Campus Guides Policies
Haitz, Lisa (haitzlm)
haitzlm at UCMAIL.UC.EDU
Wed Oct 7 15:28:57 EDT 2015
Thanks. I think that this is an excellent point. And frankly, I couldn't, nor do I want to replace subject librarians! However, as i say, we do need some technical guidelines (accessibility, responsive, etc...).
I appreciate your response, it really made me think!
:-)
Lisa
________________________________
From: Web technologies in libraries [WEB4LIB at LISTSERV.ND.EDU] on behalf of Hess, M. Ryan [MHESS8 at DEPAUL.EDU]
Sent: Wednesday, October 07, 2015 3:21 PM
To: WEB4LIB at LISTSERV.ND.EDU
Subject: Re: [WEB4LIB] Campus Guides Policies
Hi Lisa,
We too have had guide content standards and best practices in places since LG1. In fact, we learned quite a bit from LG1 which informed out current guidelines for LG2.

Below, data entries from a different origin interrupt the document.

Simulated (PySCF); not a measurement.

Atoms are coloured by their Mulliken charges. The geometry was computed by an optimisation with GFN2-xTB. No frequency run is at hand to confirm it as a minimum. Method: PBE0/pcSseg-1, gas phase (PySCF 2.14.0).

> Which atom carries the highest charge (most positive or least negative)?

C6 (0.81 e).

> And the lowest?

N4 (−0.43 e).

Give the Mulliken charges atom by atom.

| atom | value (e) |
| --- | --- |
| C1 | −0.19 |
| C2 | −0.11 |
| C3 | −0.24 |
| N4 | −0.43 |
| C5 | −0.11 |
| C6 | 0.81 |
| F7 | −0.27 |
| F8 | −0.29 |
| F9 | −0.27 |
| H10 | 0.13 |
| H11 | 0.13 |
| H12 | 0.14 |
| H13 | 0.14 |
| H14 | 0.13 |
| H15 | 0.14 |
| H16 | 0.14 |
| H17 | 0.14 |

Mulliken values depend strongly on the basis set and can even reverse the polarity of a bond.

You've probably been inundated with guidelines by now, but I would add the following to the conversation:
I think its very common to have different cultures in an organization that view web content differently. It became a chief concern of the LG2 Project to establish an understanding that certain parties should have authority over certain decisions by virtue of their professional focus. For example, Library Instruction should have ultimate say over pedagogy (guidelines for guides), but Digital Services should over Info Architecture/Usability and Tech Services should over organizing the resources. I think we all need to be better at learning to lean on the expertise around us and not think any single person knows it all. Well, anyone except Neil deGrasse Tyson....
To illustrate this, I've noticed that most librarians still don't think in terms of responsive design and so their guides are often designed with full-screen users in mind. Because of this issue, we enshrined the concept of simple, linear narratives within our guide creation guidelines and locked-down templates to keep people from missing this critical usability issue with a responsive site. At the same time, we allowed the subject expert total freedom in terms of how many pages they create and how they label/organize those pages.
M Ryan Hess
Digital Services Coordinator
DePaul University
JTR 303-C, DePaul University, Lincoln Park Campus, 2350 N Kenmore Ave., Chicago IL 60614
office: 773-325-7829 | cell: 650-224-7279 | fax: 773-325-2297 | mhess8 at depaul.edu<https://outlook.depaul.edu/owa/UrlBlockedError.aspx>
________________________________
From: Web technologies in libraries [WEB4LIB at LISTSERV.ND.EDU] on behalf of Henley, Michelle R. [gerry.8 at OSU.EDU]
Sent: Tuesday, October 06, 2015 3:35 PM
To: WEB4LIB at LISTSERV.ND.EDU
Subject: Re: [WEB4LIB] Campus Guides Policies
Hi Lisa,
Here is some information from someone who was involved in our LibGuides 2.0 rollout:
The Ohio State University Libraries policy recommends reusing provided widgets/database links for ease of maintenance and also limits the scope of the system to subject guides for a novice audience. Our concern was very much that people would try to use LibGuides for everything, rather than using our blog system and library website for non-guide content.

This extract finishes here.